ZXDB and russian web resources

This is the place for general discussion and updates about the ZXDB Database. This forum is not specific to Spectrum Computing.

Moderator: druellan

Post Reply
User avatar
Einar Saukas
Bugaboo
Posts: 3070
Joined: Wed Nov 15, 2017 2:48 pm

Re: ZXDB and russian web resources

Post by Einar Saukas »

Ralf wrote: Tue Apr 10, 2018 8:18 am Einar, does it mean that you don't want individual MIA Russian games to be submitted to Spectrum Computing and ZXDB like here viewtopic.php?f=30&t=591 because you are going to get it all in some big import?
Any integration will take considerable time to be done properly. In the meantime, we shouldn't stop adding titles to the database.

Please continue providing more titles but, whenever you have the corresponding page links at those Russians sites, please provide them too. We will also store these links in ZXDB, so it will be much easier to integrate with these sites later.
User avatar
Einar Saukas
Bugaboo
Posts: 3070
Joined: Wed Nov 15, 2017 2:48 pm

Re: ZXDB and russian web resources

Post by Einar Saukas »

moroz1999 wrote: Tue Apr 10, 2018 9:34 pmI've sent you contacts in private message. Please ask me if you need to contact anybody, I can help in some cases.
Thanks a lot! Since you also have similar plans, I will certainly involve you in these discussions too. So we can find the solution that works best for everyone.

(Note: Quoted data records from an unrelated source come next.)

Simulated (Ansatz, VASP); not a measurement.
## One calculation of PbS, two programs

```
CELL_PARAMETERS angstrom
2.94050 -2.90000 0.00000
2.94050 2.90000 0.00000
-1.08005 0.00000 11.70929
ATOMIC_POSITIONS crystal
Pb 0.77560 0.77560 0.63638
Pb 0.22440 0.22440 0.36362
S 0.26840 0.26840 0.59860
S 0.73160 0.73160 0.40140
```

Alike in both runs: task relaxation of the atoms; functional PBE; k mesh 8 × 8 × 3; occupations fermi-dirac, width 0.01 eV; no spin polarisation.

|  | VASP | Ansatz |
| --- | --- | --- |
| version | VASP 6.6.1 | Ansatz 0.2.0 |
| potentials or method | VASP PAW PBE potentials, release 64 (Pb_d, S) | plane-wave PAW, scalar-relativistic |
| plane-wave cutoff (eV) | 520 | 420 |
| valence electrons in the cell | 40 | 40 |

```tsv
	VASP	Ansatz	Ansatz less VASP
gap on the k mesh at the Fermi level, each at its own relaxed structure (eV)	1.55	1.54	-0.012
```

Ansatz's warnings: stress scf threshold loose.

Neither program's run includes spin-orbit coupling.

moroz1999 wrote: Tue Apr 10, 2018 9:34 pm
Einar Saukas wrote: Tue Apr 10, 2018 3:19 amSomething else we need to decide is, if it makes more sense for you to integrate with all sites separately, or integrate them with ZXDB first so ZX-Art can simply obtain this information from a single source afterwards. Again, let's talk about it in further detail to find out the best solution for everybody involved.
That's the most complicated question really. Ralf has really got the point: new software has been added to different databases constantly as we are speaking, so even if you import one of archives, the week after you'll have to repeat it and somehow deal with the fact that same software gets added into different non-related databases.
ZXDB already deals with integrations that need to be updated periodically, such as RZX Archive and ZXSR. It's not too much of a problem, we just need to be careful on establishing a good process for each case.

moroz1999 wrote: Tue Apr 10, 2018 9:34 pmI'm going to resolve it this way:
1. I'll hold the unique guids for each author, alias, group, production and release from each database. This will allow me to run the import procedure more than once, so only the added information would have been imported.
What does "production" mean?

I agree about the others.

moroz1999 wrote: Tue Apr 10, 2018 9:34 pm2. For every new file I'll check the file's MD5, and if it already exists in database, I'll just save an additional guid, not make a duplicate.
Also if a file disappears from ZXDB, it means the file was considered obsolete and replaced with a better version, so it may be better for you to replace it too.

Therefore it may work better for you if you simply drop all files from ZXDB, then import them all again. If any additional information you have (like comments) is associated with releases instead of individual files, then reimporting all files won't affect anything on your side.

moroz1999 wrote: Tue Apr 10, 2018 9:34 pm3. For every new file non-existing in database, I'll try to find the existing author and author's existing software (by name+year) and add a new release to the existing software.
This won't be necessary for new files reimported from ZXDB, because each one of them will already have ENTRY_ID and RELEASE_SEQ.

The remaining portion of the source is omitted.